Why would anyone want to do this, you ask?

I'm generally scared of side-effects and cross-machine/OS file system shenanigans, and want to isolate the side effects to very few functions. Also, the pdf will actually be programmatically exported, converted in all sorts of different functions. Lastly, I need a lot of these pdfs, and I want them easily compiled and cached before deploying to a server which may not have texi2dvi.

Please stop me if I am just absolutely "using it wrong".


Solution

  • Put simply: in the general case you can’t. But sometimes these tools allow you to specify an output file, in which case you can (on some systems, but note that this is not portable) specify /dev/stdout as the output file.

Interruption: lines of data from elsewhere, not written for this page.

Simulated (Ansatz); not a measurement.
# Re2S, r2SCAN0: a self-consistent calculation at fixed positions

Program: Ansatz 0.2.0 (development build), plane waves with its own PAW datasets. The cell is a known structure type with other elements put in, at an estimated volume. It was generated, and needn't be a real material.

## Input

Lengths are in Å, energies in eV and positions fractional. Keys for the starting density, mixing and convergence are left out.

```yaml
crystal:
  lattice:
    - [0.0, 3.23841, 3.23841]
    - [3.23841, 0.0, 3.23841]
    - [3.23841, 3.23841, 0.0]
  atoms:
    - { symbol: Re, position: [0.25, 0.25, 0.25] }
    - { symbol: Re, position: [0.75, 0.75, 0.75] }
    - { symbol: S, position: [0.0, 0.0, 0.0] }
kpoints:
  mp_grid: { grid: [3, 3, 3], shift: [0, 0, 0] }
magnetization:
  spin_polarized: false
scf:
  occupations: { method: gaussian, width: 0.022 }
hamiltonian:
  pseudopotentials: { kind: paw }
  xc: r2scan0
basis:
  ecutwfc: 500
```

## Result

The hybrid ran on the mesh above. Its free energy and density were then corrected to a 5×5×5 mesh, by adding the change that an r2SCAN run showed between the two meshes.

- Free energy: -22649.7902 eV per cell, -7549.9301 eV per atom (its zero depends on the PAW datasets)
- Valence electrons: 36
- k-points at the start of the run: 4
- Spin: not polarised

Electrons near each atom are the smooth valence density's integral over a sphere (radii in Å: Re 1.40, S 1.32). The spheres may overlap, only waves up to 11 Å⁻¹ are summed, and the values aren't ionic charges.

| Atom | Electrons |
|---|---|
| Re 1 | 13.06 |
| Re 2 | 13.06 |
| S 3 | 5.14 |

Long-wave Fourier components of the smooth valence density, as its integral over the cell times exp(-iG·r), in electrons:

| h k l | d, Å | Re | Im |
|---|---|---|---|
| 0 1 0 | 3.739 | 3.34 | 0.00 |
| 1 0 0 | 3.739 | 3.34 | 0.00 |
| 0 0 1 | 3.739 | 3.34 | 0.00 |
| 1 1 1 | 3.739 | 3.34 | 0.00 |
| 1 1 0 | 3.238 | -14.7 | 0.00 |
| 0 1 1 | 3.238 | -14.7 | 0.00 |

    According to the texi2pdf manpage, the following should therefore work:

    reprex_as_pdf <- system2(
        command = "texi2pdf",
        args = c("reprex.tex", "-o", "/dev/stdout"),
        stdout = TRUE, stderr = TRUE
    )
    

    However, this doesn’t prevent the tool from touching the file system in other ways (creating temporary files etc). There’s no way to prevent this, nor would it be desirable: these effects should be transparent to the user. The exception is the generation of multiple output files (e.g. log files), which TeX related tools unfortunately do prolifically.

    To answer your bonus question: this is once again not possible in a platform independent way but on POSIX systems you can create a named pipe. However, for all intents and purposes from an R perspective this behaves like an ordinary file, and it’s managed by the file system.